Silence, whose drowsy eyelids
are soft leaves,
And whose half-sleeping eyes are the blue
flowers,
On whose still breast the water-lily heaves,
And all her speech the whisper of the
showers.
Made of all things that in
the water sway,
The quiet reed kissing the arrowhead,
The willows murmuring, all a summer day,
“Silence”—sweet
word, and ne’er so softly said
As here along this path of
brooding peace,
Where all things dream, and nothing else
is done
But all such gentle businesses as these
Of leaves and rippling wind, and setting
sun
Turning the stream to a long
lane of gold,
Where the young moon shall walk with feet
of pearl,
And, framed in sleeping lilies, fold on
fold.
Gaze at herself like any mortal girl.
But, after all, trees are perhaps the best expression of silence, massed as they are with the merest hint of movement, and breathing the merest suggestion of a sigh; and seldom have I seen such abundance and variety of trees as along our old canal—cedars and hemlocks and hickory dominating green slopes of rocky pasture, with here and there a clump of silver birches bent over with the strain of last year’s snow; and all along, near by the water, beech and basswood, blue-gum and pin-oak, ash, and even chestnut flourishing still, in defiance of blight. Nor have I ever seen such sheets of water-lilies as starred the swampy thickets, in which elder and hazels and every conceivable bush and shrub and giant grass and cane make wildernesses pathless indeed save to the mink and the water-snake, and the imagination that would fain explore their glimmering recesses.

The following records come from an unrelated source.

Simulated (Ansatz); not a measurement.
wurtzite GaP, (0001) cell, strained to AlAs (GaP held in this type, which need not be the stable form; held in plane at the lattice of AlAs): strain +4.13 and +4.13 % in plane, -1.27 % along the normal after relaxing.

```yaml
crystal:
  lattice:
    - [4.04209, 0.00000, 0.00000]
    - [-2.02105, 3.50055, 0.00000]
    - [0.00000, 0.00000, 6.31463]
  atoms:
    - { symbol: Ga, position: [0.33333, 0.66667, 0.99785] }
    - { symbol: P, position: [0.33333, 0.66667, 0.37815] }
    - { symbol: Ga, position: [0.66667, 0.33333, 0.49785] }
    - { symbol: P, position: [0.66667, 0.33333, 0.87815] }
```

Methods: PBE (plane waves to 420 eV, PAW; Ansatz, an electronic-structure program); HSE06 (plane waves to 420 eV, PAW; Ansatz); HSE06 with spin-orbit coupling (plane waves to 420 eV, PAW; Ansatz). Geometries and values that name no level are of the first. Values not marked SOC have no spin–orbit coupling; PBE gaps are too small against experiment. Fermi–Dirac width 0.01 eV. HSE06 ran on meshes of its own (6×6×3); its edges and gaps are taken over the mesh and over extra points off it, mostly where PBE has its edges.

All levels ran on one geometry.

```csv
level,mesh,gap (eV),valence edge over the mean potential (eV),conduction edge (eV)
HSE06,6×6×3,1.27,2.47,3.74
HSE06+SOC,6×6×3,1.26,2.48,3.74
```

No, nothing except birds and trees, water-lilies and such like happenings, ever happens along the old canal; and our nearest to a human event was our meeting with a lonely, melancholy man, sitting near a moss-grown water-wheel, smoking a corn-cob pipe, and gazing wistfully across at the Ramapo Hills, over which great sunlit clouds were billowing and casting slow-moving shadows. Stopping, we passed him the time of day and inquired when the next barge was due. For answer he took a long draw at his corn-cob, and, taking his eyes for a moment from the landscape, said in a far-away manner that it might be due any time now, as the spring had come and gone, and implying, with a sort of sad humour in his eyes, that spring makes all things possible, brings all things back, even an old slow-moving barge along the old canal.
“What do they carry on the canal?” I asked the melancholy man, the romantic green hush and the gleaming water not irrelevantly flashing on my fancy that far-away immortal picture of the lily-maid of Astolat on her strange journey, with a letter in her hand for Lancelot.
“Coal,” was his answer; and, again drawing at his corn-cob, he added, with a sad and understanding smile, “once in a great while.” Like most melancholy men, he seemed to have brains, in his way, and to have no particular work on hand, except, like ourselves, to dream.